Bill on Home Schooling Narrowly Killed in Iowa
By a razor-thin margin, the Iowa Senate has killed a proposed compromise in the state's longstanding statemate over home schooling.
The failure of the bill in the final days of the legislature's 1990 session leaves state and local authorities facing another yearlong impasse over how to deal with home educators or parents who place their children in church-affiliated schools that employ noncertified teachers.
The measure would have for the first time in many years given parents throughout the state the legal right to teach their children at home.
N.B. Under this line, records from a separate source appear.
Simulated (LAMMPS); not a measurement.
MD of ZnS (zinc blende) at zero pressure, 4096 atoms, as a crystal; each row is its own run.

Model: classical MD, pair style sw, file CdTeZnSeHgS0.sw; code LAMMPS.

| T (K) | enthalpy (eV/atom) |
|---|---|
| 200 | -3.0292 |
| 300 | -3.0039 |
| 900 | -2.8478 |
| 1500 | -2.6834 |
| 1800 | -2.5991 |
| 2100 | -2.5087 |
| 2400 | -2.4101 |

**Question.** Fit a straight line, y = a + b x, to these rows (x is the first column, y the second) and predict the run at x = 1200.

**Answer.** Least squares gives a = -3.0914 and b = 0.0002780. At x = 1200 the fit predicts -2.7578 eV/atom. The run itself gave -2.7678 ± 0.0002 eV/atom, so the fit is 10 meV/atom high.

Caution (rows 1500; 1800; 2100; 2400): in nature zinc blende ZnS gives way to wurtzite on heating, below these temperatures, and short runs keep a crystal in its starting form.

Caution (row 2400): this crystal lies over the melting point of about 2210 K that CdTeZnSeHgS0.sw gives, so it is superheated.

The death blow to the compromise effort came April 6, when the Senate by a 25-to-24 vote rejected a version drafted by a legislative conference committee. The House did not consider the proposal.
A key factor in the bill's defeat was opposition from fundamentalist Christians, who especially objected to provisions allowing the state to remove children from their homes if they were not attending school regularly or were not being educated in a state-approved manner.
The fate of the bill left some of those involved pessimistic about the prospects for resolving the home-schooling dispute.
Senator Patrick Deluhery, the Davenport Democrat who chaired the Senate side of the House-Senate conference committee, noted that the Senate tends to be more sympathetic to the concerns of home educators, while the House tends to side with those who see a need for tight state controls on the practice.
"A bill that might pass the House can't get through the Senate," Mr. Deluhery lamented, "and a bill that can pass the Senate fails in the House."
Subject to Arrest
Home educators and noncertified teachers have been subject to arrest since July 1, when a one-year moratorium on enforcing the state's compulsory-education law expired.
But Director of Education William L. Lepley has urged that prosecutions be delayed until the state board of education has clarified the issue, and, state officials say, no prosecutions have taken place.
"By having a law that is not enforced, we have no law," Senator Deluhery said. "The interests of children are being neglected because of the total absence of state involvement in the home-schooling network that exists in our state."
The measure offered by the conference committee was modeled on a plan proposed by the state board last fall.
Although the measure did not authorize noncertified church-school instruction, it provided for two types of legal home schooling: competent private instruction by a certified teacher, and competent private instruction by a noncertified parent or guardian.
Under the measure, school districts would count students being taught at home as part of their enrollment, and would hire certified personnel to provide instructional services on a consulting basis to nonlicensed home educators.
Children taught by noncertified persons would have to score above the 30th percentile on standardized achievement tests for their home instruction to continue.
The measure had entered the conference committee as a bill designed to revise the state's truancy laws, which the legislature has been unable to update largely because of the home-schooling debate.
The conference committee tacked onto the measure provisions legalizing home education and empowering the state board, beginning in 1995, to issue regulations changing the scope of the compulsory-school-attendance law, which currently covers children ages 7 to 16.
The provisions of the bill dealing with truancy would have required truant officers to report children who are truant or have accumulated 15 unexcused absences from school over three years to the county attorney. That official then could investigate the situation and, if necessary, petition a juvenile court to have the child declared in need of state assistance and removed from the home.
"No one wants enforcement that includes the possibility of taking their children away," asserted Paul V. Zylstra, president of Iowans for Christian Education, one of seven groups that lobbied against the bill.
Mr. Zylstra also criticized the provisions of the bill requiring children schooled at home to score above a minimum level on standardized tests. Such tests are biased against home-schooled students, he said.
Senator Ray A. Taylor, a Republican who favors easing the attendance law, argued that many home educators would have rebelled against the measure and continued to educate their children outside the law.